I never suggested this was unique to Stoner, only that it is brilliant. The execution, on the other hand, is nearly impossible without CNC machinery, and that is the magical bit that Stoner built this rifle around, the ability to make many fully interchangeable parts to a high tolerance that did not require a lot of skilled labor to manufacture.
The barrel collar is actually not a Stoner invention- it was invented by Melvin Johnson, who made the Johnson rifle. Both the collar and bolthead were directly adapted from his designs, as well as the overall layout of the AR series and many other ideas. Stoner figured out how to put all these parts into an aluminum frame, but the components were all adapted from the Johnson 1941 LMG.
“The barrel collar is actually not a Stoner invention-” as I mentioned above. There are a lot of “Borrowed” ideas on the platform, but he borrowed the better ones, unquestionably.
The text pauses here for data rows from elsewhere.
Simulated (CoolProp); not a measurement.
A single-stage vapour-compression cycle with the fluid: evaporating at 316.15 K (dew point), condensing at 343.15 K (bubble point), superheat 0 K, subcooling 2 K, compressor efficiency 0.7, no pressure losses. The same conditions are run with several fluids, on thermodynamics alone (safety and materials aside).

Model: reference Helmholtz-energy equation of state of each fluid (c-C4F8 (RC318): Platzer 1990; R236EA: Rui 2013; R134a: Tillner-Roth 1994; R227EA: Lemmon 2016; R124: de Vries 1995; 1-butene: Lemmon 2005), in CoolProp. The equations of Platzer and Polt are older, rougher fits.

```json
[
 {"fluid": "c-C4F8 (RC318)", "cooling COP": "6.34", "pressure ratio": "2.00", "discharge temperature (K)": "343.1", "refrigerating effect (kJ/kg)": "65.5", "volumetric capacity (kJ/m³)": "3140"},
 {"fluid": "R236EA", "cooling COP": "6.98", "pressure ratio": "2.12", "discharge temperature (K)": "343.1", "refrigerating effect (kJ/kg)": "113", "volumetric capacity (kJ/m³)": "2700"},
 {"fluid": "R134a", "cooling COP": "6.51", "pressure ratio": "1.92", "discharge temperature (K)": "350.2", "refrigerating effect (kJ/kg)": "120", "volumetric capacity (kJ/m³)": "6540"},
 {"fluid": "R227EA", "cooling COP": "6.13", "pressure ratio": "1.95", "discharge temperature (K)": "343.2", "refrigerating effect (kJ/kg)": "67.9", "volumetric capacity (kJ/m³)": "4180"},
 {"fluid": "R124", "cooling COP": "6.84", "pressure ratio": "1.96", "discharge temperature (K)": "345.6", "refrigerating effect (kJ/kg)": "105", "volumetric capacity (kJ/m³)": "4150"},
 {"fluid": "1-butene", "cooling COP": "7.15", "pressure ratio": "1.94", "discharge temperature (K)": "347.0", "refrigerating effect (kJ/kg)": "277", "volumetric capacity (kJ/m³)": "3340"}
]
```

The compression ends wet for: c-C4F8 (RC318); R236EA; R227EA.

Jerry said: Although I have not verified the claim, I’ve read claims the gas system can be traced to the Swedish AG42.
Well, I can’t say whether or not Eugene Stoner knew about the AG-42 (though I can’t imagine he didn’t), but it’s definitely a previous direct-impingement system, like the MAS-49 family.
Probably fairest to view the AR-10/AR-15 system as the culmination of that line of development (at least so far).